But these million-dollar houses strewn about Vancouver’s west side have been left to decay by absentee owners planning to cash in on a speculative real estate market now getting global attention, according to the contributors of a new crowd sourced blog.

Last month, a group of about 20 concerned west side residents began posting to Beautiful Empty Homes of Vancouver, intent on documenting the ghost towns they fear many of their neighbourhoods are becoming, blog contributor James Macdonald said. There are now dozens of homes documented on the site.

“The neighbours (of the abandoned homes) are often irate, some of these houses have often been empty for four years or five years,” said Macdonald, an urban planner who has worked in sub-Saharan Africa and Southeast Asia.

“The only (homes) on the site are the ones you can ride by on a bicycle, or you can walk by, and say, ‘Wow, that’s an empty home,”’ he added. “If you speak to neighbours they’ll say, ‘Look, there are way more – there are lots where somebody’s paying a landscaping company to maintain (the appearance of a settled home).’”
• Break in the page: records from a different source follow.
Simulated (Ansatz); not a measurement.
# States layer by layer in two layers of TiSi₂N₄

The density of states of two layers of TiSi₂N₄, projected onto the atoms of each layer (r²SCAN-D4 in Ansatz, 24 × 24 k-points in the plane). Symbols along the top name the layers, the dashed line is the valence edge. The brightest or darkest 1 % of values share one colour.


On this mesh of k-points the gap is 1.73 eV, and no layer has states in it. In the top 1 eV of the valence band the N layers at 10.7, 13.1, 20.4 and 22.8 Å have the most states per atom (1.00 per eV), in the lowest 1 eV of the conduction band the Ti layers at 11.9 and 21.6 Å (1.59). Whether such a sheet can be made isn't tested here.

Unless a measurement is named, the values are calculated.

The most extreme case of decay involves a home in Shaughnessy that became a den for coyotes, according to a neighbour interviewed for the blog post. Macdonald said he and other blog contributors have talked to elderly residents who say the empty homes around them make them feel unsafe.

“Our concern is that people should be living in these homes,” Macdonald said. “If you let enough homes be empty, then you kill a community or what makes a city livable.

“People move to a city because there are other people living there that they want to interact with.”

Macdonald acknowledged the blog cheekily pushes for squatters to move from places like Oppenheimer Park into the homes because “the city hasn’t done anything, so that would be the next step.” (“Realistically, there’s no legal regime in Vancouver that would permit squatting,” Macdonald conceded.)

He and the group are, however, asking municipal political parties to adjust the Vancouver Charter and implement a punitive vacant property tax on these empty homes that is “high enough to motivate landowners to ensure the property was lived in up to the time of demolition/ redevelopment.”

So far, the left-leaning COPE and Green parties have supported such a tax.

The group is also asking the parties to back a 15-to-20-per-cent surcharge on the price of a home for a non-resident buyer, which Macdonald said may not curb speculative purchases from out of the country but will help pay for infrastructure and public services like transportation and education.

But it is hard to determine whether a home is owned by a Canadian resident and why it is sitting empty, according to Bing Thom Architects’ Andy Yan, whose 2009 study of BC Hydro data found roughly 15 per cent of all downtown Vancouver condos were vacant.

Abandoned homes are being documented on a blog called Beautiful Empty Homes of Vancouver. The group behind the blog wants the city to impose a punitive vacant property tax.

The blog is “a documentation of what happens when Vancouver real estate enters the global real estate market,” but there may be factors other than absentee owners that contribute to the rubble-strewn yards and the decaying homes it showcases, Yan said.

As aging baby boomers begin downsizing to condos in other parts of the city “perhaps a good number” of their single-family homes are sitting empty between real estate deals, Yan said.

Still, this phenomenon could be the “edge of the new normal,” as Vancouver becomes a “resort city” where people from around the world invest their money in home ownership.

Regardless of why they are emptying, these neighbourhoods were centred around public schools and built for families, Yan said.

The planning of these neighbourhoods is part of “an incredible legacy that previous generations of Vancouverites have given us and the issue is how do we build upon that heritage and not squander it.

“It’s not something to be angry about, but to be considered and to really think about what you want in your city.”